Thousands of Lebanese have attended the funeral of an anti-Syrian lawmaker, whose assassination has fueled tensions ahead of a parliament session to choose the next president.
Senior lawmakers and political leaders on Friday turned out for the funeral of Antoine Ghanem, who was killed in a bomb blast in a Christian suburb of east Beirut Wednesday.
Mourners waved the white and green flag of the Phalange Party, the Christian political group to which Ghanem belonged.
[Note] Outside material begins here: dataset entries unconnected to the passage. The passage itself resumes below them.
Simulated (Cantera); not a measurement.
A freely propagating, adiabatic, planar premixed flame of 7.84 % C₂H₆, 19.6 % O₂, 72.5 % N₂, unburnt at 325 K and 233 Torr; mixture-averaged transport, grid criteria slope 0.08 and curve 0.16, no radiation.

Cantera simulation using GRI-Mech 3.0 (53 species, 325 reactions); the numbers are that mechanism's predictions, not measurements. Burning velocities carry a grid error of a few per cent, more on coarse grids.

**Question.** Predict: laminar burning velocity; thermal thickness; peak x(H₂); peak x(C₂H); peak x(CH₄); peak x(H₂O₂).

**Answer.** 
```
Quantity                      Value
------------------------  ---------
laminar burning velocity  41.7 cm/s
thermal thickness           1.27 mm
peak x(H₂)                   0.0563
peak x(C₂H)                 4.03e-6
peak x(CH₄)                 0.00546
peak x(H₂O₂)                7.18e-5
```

Former Lebanese President Amin Gemayel eulogized Ghanem and urged lawmakers to carry out an election on Tuesday for a new president to succeed pro-Syrian head of state Emile Lahoud. Lebanon's parliament is scheduled to meet Tuesday to select a new president.
In Washington today, US Secretary of State Condoleezza Rice and visiting French Foreign Minister Bernard Kouchner issued a joint statement condemning Ghanem's assassination "in the strongest possible terms."
Rice and Kouchner reaffirmed it is crucial for presidential elections to be held according to Lebanon's constitution.
Wednesday's bomb attack killed Ghanem and six other people. He was a member of the pro-government coalition locked in a power struggle with opposition groups backed by Syria.
Ghanem was the fourth member of parliament and eighth prominent anti-Syrian figure to be killed in Lebanon in the last two years. Syria has denied involvement in any of the attacks.
Thursday at the United Nations, the Security Council condemned the killing of Ghanem and demanded an immediate end to what it called the targeted assassinations of Lebanese political leaders.